Small volume expansion of the splitting of multiple Neumann Laplacian eigenvalues due to a grounded inclusion in two dimensions

TL;DR

This paper derives the first terms of the asymptotic expansion for how Neumann Laplacian eigenvalues split when a small grounded inclusion is introduced in two dimensions, providing explicit formulas and decay rates.

Contribution

It introduces explicit formulas for the eigenvalue splitting due to small inclusions, including decay rates and dependence on eigenfunctions, size, and position.

Findings

Eigenvalue splitting formulas derived for small inclusions.

One eigenvalue decays like O(1/log(ε)), the other like O(ε^2).

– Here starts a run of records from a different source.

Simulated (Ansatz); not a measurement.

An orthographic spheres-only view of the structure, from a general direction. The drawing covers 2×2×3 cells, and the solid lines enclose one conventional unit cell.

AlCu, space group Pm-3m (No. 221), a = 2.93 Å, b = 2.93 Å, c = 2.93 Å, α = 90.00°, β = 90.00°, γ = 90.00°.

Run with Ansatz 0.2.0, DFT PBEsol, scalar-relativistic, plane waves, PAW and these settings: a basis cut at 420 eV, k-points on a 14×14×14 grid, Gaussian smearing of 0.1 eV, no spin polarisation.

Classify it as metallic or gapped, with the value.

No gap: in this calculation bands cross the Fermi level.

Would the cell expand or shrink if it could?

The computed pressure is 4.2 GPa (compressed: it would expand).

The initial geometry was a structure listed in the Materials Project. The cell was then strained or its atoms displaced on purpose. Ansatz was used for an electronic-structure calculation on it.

Explicit dependence on unperturbed eigenfunctions and inclusion parameters.

Abstract

The first terms of the small volume asymptotic expansion for the splitting of Neumann boundary condition Laplacian eigenvalues due to a grounded inclusion of size {\epsilon} are derived. An explicit formula to compute the first term from the eigenvalues and eigenfunctions of the unperturbed domain, the inclusion size and position is given. As a consequence, when an eigenvalue of double multiplicity splits in two distinct eigenvalues, one decays like O(1/log({\epsilon})), the other like O({\epsilon}^2).